Under the terms of the debt arrangement, the Company will repay the outstanding balance of Debentures Series B in the amount of NIS 243 million (including accrued interest and without interest on arrears, which is not part debentures Series B terms and conditions). The Company will also make early repayment for holders of Debentures Series C in an amount of NIS 720 million, which includes the original repayments of Debentures Series C principle for 2020 - 2022 and 65% of the original repayment for 2023, as well as accrued interest on Debentures Series C at the nominal coupon rate, without interest on arrears. In addition, the Company will issue new Debentures Series D to holders of Debentures Series C against 35% of the original repayment for 2023. The proforma balance of the Company’s cash after completion of the foregoing debt settlement, including the costs of the debt settlement proceedings and current expenses, is expected in our estimate to amount to NIS 400 million.
The Company’s net financial debt on the eve of closing the transaction is expected to amount to NIS 1.75 billion (balance of the principle without accrued interest) and after the completion of the transaction to amount to NIS 1.53 billion (including the allocation of Debentures Series C to Internet Zahav), a decrease of NIS 220 million. Interest on Debentures Series C is expected to drop from 4.85% to 3.85%. As part of the arrangement, the Company will place, in favor of the debenture holders (Series C and D), a first-degree lien on all Bezeq shares held, directly and indirectly, by the Company as well as the rights in the bank accounts through which the shares are pledged. In addition, the transaction will include changes in the Company’s existing financial covenants and deferral of the new covenants.

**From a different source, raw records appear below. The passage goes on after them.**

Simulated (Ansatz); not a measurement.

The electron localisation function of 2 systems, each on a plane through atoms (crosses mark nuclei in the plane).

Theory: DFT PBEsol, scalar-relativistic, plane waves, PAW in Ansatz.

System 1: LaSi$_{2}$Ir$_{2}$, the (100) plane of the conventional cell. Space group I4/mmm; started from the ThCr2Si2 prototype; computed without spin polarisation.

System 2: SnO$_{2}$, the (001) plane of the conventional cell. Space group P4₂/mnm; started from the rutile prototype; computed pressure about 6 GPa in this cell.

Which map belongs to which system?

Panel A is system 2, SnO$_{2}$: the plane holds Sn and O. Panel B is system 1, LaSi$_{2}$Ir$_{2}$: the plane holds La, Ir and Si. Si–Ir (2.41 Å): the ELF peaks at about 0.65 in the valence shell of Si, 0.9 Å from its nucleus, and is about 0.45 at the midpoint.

Sole holding of a strong base asset with poor dividend outlook
BCom’s main asset is a 26.34% stake in the share capital, of Bezeq - The Israel Telecommunication Corporation Ltd. (“Bezeq”, Aa2.il with negative outlook), which is the core of Bezeq’s controlling interest. The Company has the right to appoint 3 directors to the board of directors of Bezeq, which currently consists of 8 directors, and has certain veto rights as part of the appointment of 2 independent directors. We believe that although the Company has control of Bezeq, the scope of its impact on strategy and policy is limited. In our assessment, the heavy losses that Bezeq recorded in the fourth quarter of 2018 and the writing off of the tax asset in the second quarter of 2019 are expected to prevent distribution of dividends from Bezeq to its shareholders at least until mid-2021. Midroog assumes that Bezeq’s free cash flow for 2020-2021 will continue to be significant, in a volume of NIS 500 to NIS 800 million per year, depending on the volume of capital investment and its employee voluntary redundancy plans. However, Bezeq’s free cash flow is negative and is expected to continue thus, given the continuing decline in Bezeq’s revenue due to the fierce competition and structural changes in the telecommunications market. We also take into account Bezeq’s policy of reducing financial debt against the background of the challenges and changes in the industry, and in light of this, Bezeq’s dividend outlook is considered to be poor.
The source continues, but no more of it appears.